[Chapter 4] 4.3 Closures

4.3 Closures

Instead of returning data, a Perl subroutine can return a reference to a subroutine. This is really no different from any other ways of passing subroutine references around, except for a somewhat hidden feature involving anonymous subroutines and lexical (my) variables. Consider

$greeting = "hello world";
$rs = sub {
    print $greeting;
};
&$rs();  #prints "hello world"

In this example, the anonymous subroutine makes use of the global variable $greeting. No surprises here, right? Now, let's modify this innocuous example slightly:

sub generate_greeting {
    my($greeting) = "hello world";
    return sub {print $greeting};
}
$rs = generate_greeting();
&$rs(); # Prints "hello world"

The generate_greeting subroutine returns the reference to an anonymous subroutine, which in turn prints $greeting. The curious thing is that $greeting is a my variable that belongs to generate_greeting. Once generate_greeting finishes executing, you would expect all its local variables to be destroyed. But when you invoke the anonymous subroutine later on, using &$rs(), it manages to still print $greeting. How does it work?

Any other expression in place of the anonymous subroutine definition would have used $greeting right away. A subroutine block, on the other hand, is a package of code to be invoked at a later time, so it keeps track of all the variables it is going to need later on (taking them "to go," in a manner of speaking). When this subroutine is called subsequently and invokes print "$greeting", the subroutine remembers the value that $greeting had when that subroutine was created.

Let's modify this a bit more to really understand what this idiom is capable of:

sub generate_greeting {
    my($greeting) = @_;     # $greeting primed by arguments
    return sub {
                 my($subject)= @_;
                 print "$greeting $subject \n";
           };
}
$rs1 = generate_greeting("hello");
$rs2 = generate_greeting("my fair");

# $rs1 and $rs2 are two subroutines holding on to different $greeting's
&$rs1 ("world") ;  # prints "hello world"
&$rs2 ("lady") ;   # prints "my fair lady"

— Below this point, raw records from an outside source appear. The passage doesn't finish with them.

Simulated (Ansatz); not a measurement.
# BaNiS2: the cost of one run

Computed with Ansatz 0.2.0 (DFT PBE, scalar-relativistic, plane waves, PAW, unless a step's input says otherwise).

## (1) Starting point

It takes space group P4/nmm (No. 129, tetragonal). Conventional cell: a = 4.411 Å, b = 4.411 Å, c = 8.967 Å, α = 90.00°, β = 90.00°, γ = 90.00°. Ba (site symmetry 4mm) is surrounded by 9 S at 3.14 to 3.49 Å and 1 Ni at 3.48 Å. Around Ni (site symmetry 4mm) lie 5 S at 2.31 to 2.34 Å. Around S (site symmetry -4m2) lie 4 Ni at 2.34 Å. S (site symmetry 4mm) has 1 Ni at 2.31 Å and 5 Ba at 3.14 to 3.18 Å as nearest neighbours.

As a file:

Instead of hardcoding $greeting, we get it from generate_greeting's arguments. When generate_greeting is called the first time, the anonymous subroutine that it returns holds onto $greeting's value. Hence the subroutine referred to by $rs1 behaves somewhat like this:

$rs1 = sub { 
    my ($subject) = @_;
    my $greeting = "hello";
    print "$greeting $subject\n";   # $greeting's value is "hello"
}

The subroutine is known as a closure (the term comes from the LISP world). As you can see, it captures $greeting's value, and when it is invoked later on, it needs only one parameter.

Like some immigrants to a country who retain the culture and customs of the place in which they are born, closures are subroutines that package all the variables they need from the scope in which they are created.

As it happens, Perl creates closures only over lexical (my) variables and not over global or localized (tagged with local) variables. Let's take a peek under the covers to understand why this is so.

4.3.1 Closures, Behind the Scenes

If you are not interested in the details of how closures work, you can safely go on to the next section without loss of continuity.

Recall that the name of a variable and its value are separate entities. When it first sees $greeting, Perl binds the name "greeting" to a freshly allocated scalar value, setting the value's reference count to 1 (there's now an arrow pointing to the value). At the end of the block, Perl disassociates the name from the scalar value and decrements the value's reference count. In a typical block where you don't squirrel away references to that value, the value would be deallocated, since the reference count comes down to zero. In this example, however, the anonymous subroutine happens to use $greeting, so it increments that scalar value's reference count, thus preventing its automatic deallocation when generate_greeting finishes. When generate_greeting is called a second time, the name "greeting" is bound to a whole new scalar value, and so the second closure gets to hang on to its own scalar value.

Why don't closures work with local variables? Recall from Chapter 3, Typeglobs and Symbol Tables, that variables marked local are dynamically scoped (or "temporarily global"). A local variable's value depends on the call stack at the moment at which it is used. For this reason, if $greeting were declared local, Perl would look up its value when the anonymous subroutine is called (actually when print is called inside it), not when it is defined. You can verify this with a simple test:

sub generate_greeting {
    local ($greeting) = @_;
    return sub {
       print "$greeting \n" ;
    }
}
$rs = generate_greeting("hello");
$greeting = "Goodbye";
&$rs();      # Prints "Goodbye", not "hello"

The anonymous subroutine is not a closure in this case, because it doesn't hang onto the local value of $greeting ("hello") at the time of its creation. Once generate_greeting has finished executing, $greeting is back to its old global value, which is what is seen by the anonymous subroutine while executing.

It might appear that every time generate_greeting returns an anonymous subroutine, it creates a whole new packet of code internally. That isn't so. The code for the anonymous subroutine is generated once during compile time. $rs is internally a reference to a "code value," which in turn keeps track not only of the byte-codes themselves (which it shares with all other subroutine references pointing to the same piece of code), but also all the variables it requires from its environment (each subroutine reference packs its own private context for later use). Chapter 20 does less hand-waving and supplies exact details.

To summarize, a closure is the special case of an anonymous subroutine holding onto data that used to belong to its scope at the time of its creation.